Tragedy at Boughton
The Directory of Kent Mill People, held in the Mills Archive, is a very plain document. With entries as far back as the 1550s it lists, under name, gender, trade, date, county, and notes the significant events in the struggle of Kentish millers to make a living over the centuries.
The notes are a simple sentence: ‘Bankrupt & mill & premises for Sale’, ‘Fan tail blown off in gale, sold for demolition’, or ‘cur [cut] her throat on Tues abt 2am; now recovering’. This was the entry on 27 April 1869, for Charlotte Coulson, the second wife of George Harrison Coulson, the grandfather of Alice Edith Millen.
Some trades seem to go back centuries in families: there are Coulsons reported as millers in Durham in the 1560s and 1730s, and in Boughton under Blean in Kent from 1841. In the census of that year George is listed as a Corn Miller, employing one man, and in Melville’s Directory of Kent for 1858 he appears as a Miller and Grocer.

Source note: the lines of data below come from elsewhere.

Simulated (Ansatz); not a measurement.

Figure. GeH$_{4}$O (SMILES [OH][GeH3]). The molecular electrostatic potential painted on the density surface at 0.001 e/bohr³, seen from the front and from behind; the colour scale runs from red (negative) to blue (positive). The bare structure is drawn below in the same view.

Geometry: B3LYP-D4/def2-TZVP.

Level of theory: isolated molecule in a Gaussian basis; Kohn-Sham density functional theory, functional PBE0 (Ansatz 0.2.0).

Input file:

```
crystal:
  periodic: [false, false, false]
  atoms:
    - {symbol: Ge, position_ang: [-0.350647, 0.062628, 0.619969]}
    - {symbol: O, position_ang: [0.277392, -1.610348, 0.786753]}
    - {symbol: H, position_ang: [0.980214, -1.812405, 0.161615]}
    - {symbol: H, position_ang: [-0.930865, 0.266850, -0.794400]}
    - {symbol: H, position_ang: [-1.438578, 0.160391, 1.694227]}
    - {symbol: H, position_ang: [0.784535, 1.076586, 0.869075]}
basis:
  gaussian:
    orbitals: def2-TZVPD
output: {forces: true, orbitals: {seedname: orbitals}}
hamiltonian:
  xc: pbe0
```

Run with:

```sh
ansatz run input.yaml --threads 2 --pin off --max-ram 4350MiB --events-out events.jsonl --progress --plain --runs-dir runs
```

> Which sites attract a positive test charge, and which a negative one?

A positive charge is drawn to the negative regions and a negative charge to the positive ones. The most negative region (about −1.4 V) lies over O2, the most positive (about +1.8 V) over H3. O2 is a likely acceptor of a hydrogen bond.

George, who was born in Deal c. 1806, worked two mills in Boughton, Bull Lane Mill and a mill on The Street; he died on 8 February 1873, aged 67, and his son, George Harrison Coulson, Jr, was the inheritor, giving him the right to buy ‘the mills and all the messuages [buildings and land] and stock in hand’ of the mills at Boughton, which he had been leasing from his father since 1865. George’s will was executed by George, Jr and William Millen, his son-in-law (Alice Edith’s father). In 1873 George, Jr is recorded as a Miller at the Ordnance Street mill in Chatham, so he may have had a contract as victualler to the Royal Navy at that time. He is also listed as working at mills in Gravesend, Sittingbourne, Hornchurch and Ashford in that year, which looks as if he could not get a living only in Boughton. He had his son Horace working with him, as a smutter at the very top of the mill, working the machine to clean dirt and stones from the meal and grain; some time ‘after 1873’ he ‘lost finger here [Ordnance Street] or at Boughton’. George, Jr married Emma Epps on 30 July 1861 and by 1871 they had 5 children: Arthur 6, Emma 5, Horace 3, Harry 1, and Lewis 3 months.
George was involved in two cases where he was accused of selling underweight goods to his customers – July 1865 ‘Faversham Petty Sess[ions], involved in case re weights’; 19 February 1869 ‘County court case against GC for shortage of [maize] meal delivered’. The summer of 1868 had been unusually hot, with July temperatures in the 90s; the harvest may well have been poor and with not enough crops to mill for the meal and flour he was contracted to deliver to all his customers, George had had to try and get away with short weight. This would have probably involved a fine, and if they were already on the edge of bankruptcy may have provoked Charlotte’s suicide attempt 2 months later. They had moved to a small cottage in 1865, but in the 1871 census George is still listed as a Miller and Master employing 3 men.
George had married his first wife, Phoebe Rowland, born in 1807, the daughter of William Rowland, a farmer from Chilham, on 3 January 1833, when George was c. 27; by 1841 they had 4 children – Mary-Ann (b. 1833) 7, Phoebe (Alice Edith’s mother, b. 1835) 5, Sarah (b. 1836) 5, George, Jr (b. 1838) 3, Kate (b. 1839) 2, Elizabeth (b. 1840) 1; it is not clear if Sarah and Elizabeth lived after birth. Phoebe died in 1846 and on 21 August 1854, when he was c. 48, George married Charlotte Hilder (b. 1813), in Bermondsey, South London. She was the daughter of John, a farmer, so it is unclear why the marriage was not in the country. Despite the events of 1869, she lived to 70, dying in 1883 and outliving her husband by 10 years.
Of George’s children, Kate is listed as living with her father and Charlotte in The Street in the 1871 census but she married John Wood on 26 November 1872, was living in the 1881, 1891 and 1901 censuses at Monk Hill Hernhill Faversham and in the 1911 census at Heydale Farm Challock, near Ashford. Wood was born in 1843, and so was four years younger than his wife, who was by then 33 and may have waited to marry because of the need to look after Charlotte. Phoebe married William Millen on 23 February 1858. He was born in 1835 in Throwleigh Forstall, the largest hamlet in the Throwleigh district of Faversham. He was living there in the 1841 census and in Wilgate Green nearby in 1851. They had three daughters (Helena, b. 1858; Alice Edith, b. 1861; Bertha, b. 1865) and three sons (James George, b. 1862), Frank (b. 1869) and Sydney William (b, 1876). By 1891 Willam had prospered and was farming in the Syndale Valley at Syndale Bottom; by 1901 he was at Syndale Farm, with a new wife, Phoebe having died in 1889.